They might often seem like the most grotesque affront to intellectual enlightenment since Adolph Hitler and his hate-spewing homeboys first laid their mitts on a packet of firelighters and a pile of paperbacks, but the truth is music videos are not really any worse now than they ever were.
Yes, admittedly, sawing open your own cranium and tipping in a bucket of sewage would only yield an effect mildly more stupefying than a Saturday morning spent in the company of say, 4Music and one of its crapulent weekend countdowns (‘Top 40 Artists with IQs Under 40’, ‘Top 40 Songs to Make You Hammer Tent Pegs into Your Ears’).
On the other hand, the kind of freewheeling creativity the likes of future-big screen big leaguers Spike Jonze and Michel Gondry used to pepper their music videos with can still be seen and savoured. One sterling example of just such is the clip for Is Tropical’s The Greeks, directed by French foursome Megaforce.
In the space of three-and-a-bit minutes, the video brilliantly brings to blackly comic life the intensity, imagination and sheer bloodthirstiness that kids impose on any act of play which revolves around pointing plastic guns at each other and making ‘ratatatat’ noises. With cartoon rockets exploding everywhere and the young combatants collapsing in pools of animated gore, it’s a bit like Battle Royale meets Roger Rabbit.
This is worth mentioning because A) the video is every bit as ace as that logline makes it sound, and B) I Declare War is basically The Greeks video extended to 90 minutes. Yes, the toon-time animation is absent. But it employs the same conceit of presenting its youthful protagonists’ weapons to be as real as they imagine. Sticks become machine guns. A log is a bazooka.

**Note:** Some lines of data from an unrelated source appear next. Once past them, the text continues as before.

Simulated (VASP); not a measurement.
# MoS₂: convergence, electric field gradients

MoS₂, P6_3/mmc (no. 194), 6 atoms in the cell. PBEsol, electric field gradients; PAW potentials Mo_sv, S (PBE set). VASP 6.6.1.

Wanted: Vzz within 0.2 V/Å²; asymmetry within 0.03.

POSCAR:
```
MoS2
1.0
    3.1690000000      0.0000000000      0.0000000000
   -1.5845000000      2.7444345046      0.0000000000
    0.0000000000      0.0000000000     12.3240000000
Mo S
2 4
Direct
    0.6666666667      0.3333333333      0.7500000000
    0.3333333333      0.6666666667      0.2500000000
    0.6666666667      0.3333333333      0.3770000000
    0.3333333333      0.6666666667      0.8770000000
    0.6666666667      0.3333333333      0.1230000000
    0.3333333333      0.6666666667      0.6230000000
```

Hailing from Canada, I Declare War is co-directed by Jason Lapeyre and Robert Wilson, from a script by Lapeyre alone. The action all occurs on a single afternoon, during a single game of Capture the Flag, with a cast all aged under 16.
Any such sans-adults scenario inevitably evokes Lord of the Flies, but Lapeyre and Wilson’s movie is a heck of a lot sunnier than Golding’s classic (probably not that hard…). Which is not to suggest an absence of drama though; the game and by extension the film’s narrative are dominated by the vendetta between shouty Skinner (Michael Friend) and rival team leader and Patton-in-the-making PK (Gage Monroe).
Indeed, on occasions you find yourself getting as swept up in the reality of the imagined warfare as the youngsters – for example, the ratcheting air of menace as pint-size Backstreet Boy Quinn (Aidan Gouveia) finds himself facing a ruthless coup.
The portrayal of the kids is undoubtedly I Declare War’s biggest boon, with each being permitted their own personality and arc: from wily wild card/sole girl Jess (Mackenzie Monroe) to dim-witted comic relief Frost (Alex Cardillo), to the maladroit bromance that develops between wussy altar boy Wesley (Andy Reid) and the auburn-afro’d Joker (Spencer Howes).
The young cast play their roles with gusto, and do a great deal to eke every last ounce of entertainment from the one-location set-up. However, while that set-up is undoubtedly intriguing, once the rules have been established, you immediately find yourself asking whether Lapeyre and Wilson can sustain it over the full runtime.
To their credit, they and their actors do – but only just.